Wild ponies, wild life and wild weather.  We’ve had some windy, wet and wild weather, the kind of weather that can make Dartmoor dangerous 10 steps from the car. In places, it’s remote, barren, bleak but beautiful, when we could see it that is.  What to see on Dartmoor God only knows, the rain and mist does its best to make Dartmoor dark and atmospheric with freezing fog drowning out any sweeping vistas.
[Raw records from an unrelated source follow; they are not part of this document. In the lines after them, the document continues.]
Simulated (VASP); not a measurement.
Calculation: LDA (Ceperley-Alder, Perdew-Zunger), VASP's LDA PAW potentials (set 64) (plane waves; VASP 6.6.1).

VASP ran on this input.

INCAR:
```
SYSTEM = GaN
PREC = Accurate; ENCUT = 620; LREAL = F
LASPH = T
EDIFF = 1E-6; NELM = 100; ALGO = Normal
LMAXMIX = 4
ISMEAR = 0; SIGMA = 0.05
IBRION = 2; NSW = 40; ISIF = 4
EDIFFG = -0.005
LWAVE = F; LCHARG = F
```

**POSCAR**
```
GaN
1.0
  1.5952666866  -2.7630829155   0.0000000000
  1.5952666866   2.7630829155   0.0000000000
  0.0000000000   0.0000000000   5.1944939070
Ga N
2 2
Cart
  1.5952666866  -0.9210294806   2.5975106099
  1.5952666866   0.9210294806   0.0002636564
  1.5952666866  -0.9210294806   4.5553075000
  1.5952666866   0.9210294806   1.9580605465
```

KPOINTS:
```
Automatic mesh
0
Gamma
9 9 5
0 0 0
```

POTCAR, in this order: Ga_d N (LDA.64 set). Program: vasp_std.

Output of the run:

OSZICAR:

The place is cold enough freeze the hounds of hell, quite apt considering that Conan Doyle used Dartmoor as the location in The Hounds of the Baskerville, we’re here with our very own hound from hell, though we call him Lord Nelson.  We visited from Haytor and Hound Tor to Merrivale and Grimspound, and in all honesty, we got soaked with viscous windswept rain soaking us to the skin. Trying to take a photograph was an absolute nightmare and with a new DSLR, I was eager not to kill this one like we did with our last one with the rain in Iceland.

Dartmoor wild horses

The joy of Dartmoor is in the wildlife. The hardy breed of the Dartmoor pony is an iconic sight, semi ferral and grazing on the grass. They’ve seen some extreme weather but they appear friendly readily coming up to the car. It’s a good job they know where to shelter, roaming wild about Dartmoor with over 386 square miles of granite tors and moorland which we could easily get lost in. The mist, fog and rain have robbed us of views and we’ll be back one day. Just one day when it’s not so rainy.